I have a hard time finding the steady state equation that determines this l1.

My households supply labor inelastically, so they do not choose endogenously labor. The three firms choose the sectoral split of labor, but I somehow cannot manage to find the SS equation for this split l1, l2 and l3 that are the labor share of the sectors in total labor. Is this split exogenous rather than endogenous ? My first hint would be that the split in endogenous as one sector can become bigger than the others and demand for a higher share of labor than the others that are declining.

Thank you

That split should be endogenous.

@jpfeifer thanks. How do you make sectoral shares endogenous if labor is supplied inelastically but households, such that labor does not show up in the household’s utility function? When it does, it is pretty straightforward.

There is one equation that I’m missing here in my model. For now, I fixed the sectoral share l_r and l_f. If I want to make l_r and l_f endogenous, I need to add two equations, of which one would be given by the labor market equilibrium condition: 1 = l_f + l_r. The other equation to had, I have no clue (maybe a problem with p_r the price of the second firm. Price of the final good firm is normalized to 1 and is the numeraire).

model.mod (25.5 KB)

Thank you

I am not sure I understand the problem. You know that households will supply 1 unit of total labor. Demand needs to adjust so that that one unit is demanded (unless there is unemployment). If there is competition, wages in all sectors typically need to be equal. Then the marginal products of labor implicitly define labor demand of each sector, which together with the adding up constraint should allow to obtain the solution.

Thank you @jpfeifer

I’ve been trying to find the steady state value of labor sector shares, but I always hit the wall. I somewhat end up with two unknowns in one equation. There’s something that I’m not seeing, even though this looks very basic.

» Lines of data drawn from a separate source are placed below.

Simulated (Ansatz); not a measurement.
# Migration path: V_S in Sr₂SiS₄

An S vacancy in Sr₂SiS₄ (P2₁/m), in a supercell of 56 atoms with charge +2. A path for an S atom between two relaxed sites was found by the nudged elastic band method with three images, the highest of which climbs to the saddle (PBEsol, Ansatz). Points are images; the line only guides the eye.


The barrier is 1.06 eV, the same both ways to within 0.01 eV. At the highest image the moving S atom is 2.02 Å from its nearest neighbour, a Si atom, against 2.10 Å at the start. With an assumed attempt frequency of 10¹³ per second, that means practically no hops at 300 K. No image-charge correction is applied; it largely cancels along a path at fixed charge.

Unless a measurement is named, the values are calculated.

It seems you are missing something that determines the size of the economy to pin down the respective output levels.

If you are talking about resource constraint and market equilibrium for the two sectors, I have them. Are you ? @jpfeifer

If so, I’ll start again from there then ! Thanks

I am not saying you need to start from there, but that these equations should help determine the equilibrium. If you had endogenous labor supply, you still would not be able to do without them.

Thanks for your help. I forgot the consumption decision of good 2 for my household, which is why I could not find the SS anaticaly.

Good afternoon @jpfeifer ,

I am jumping back on this thread. You said “You know that households will supply 1 unit of total labor. Demand needs to adjust so that that one unit is demanded (unless there is unemployment). If there is competition, wages in all sectors typically need to be equal.”. Does that mean that the sectoral labor shares will be constant through time as wages equates in all sector at each time, so that there is no incentive to move from on sector to another ?

Thanks

No, that just means the different margins including labor need to adjust to shocks to satisfy these conditions.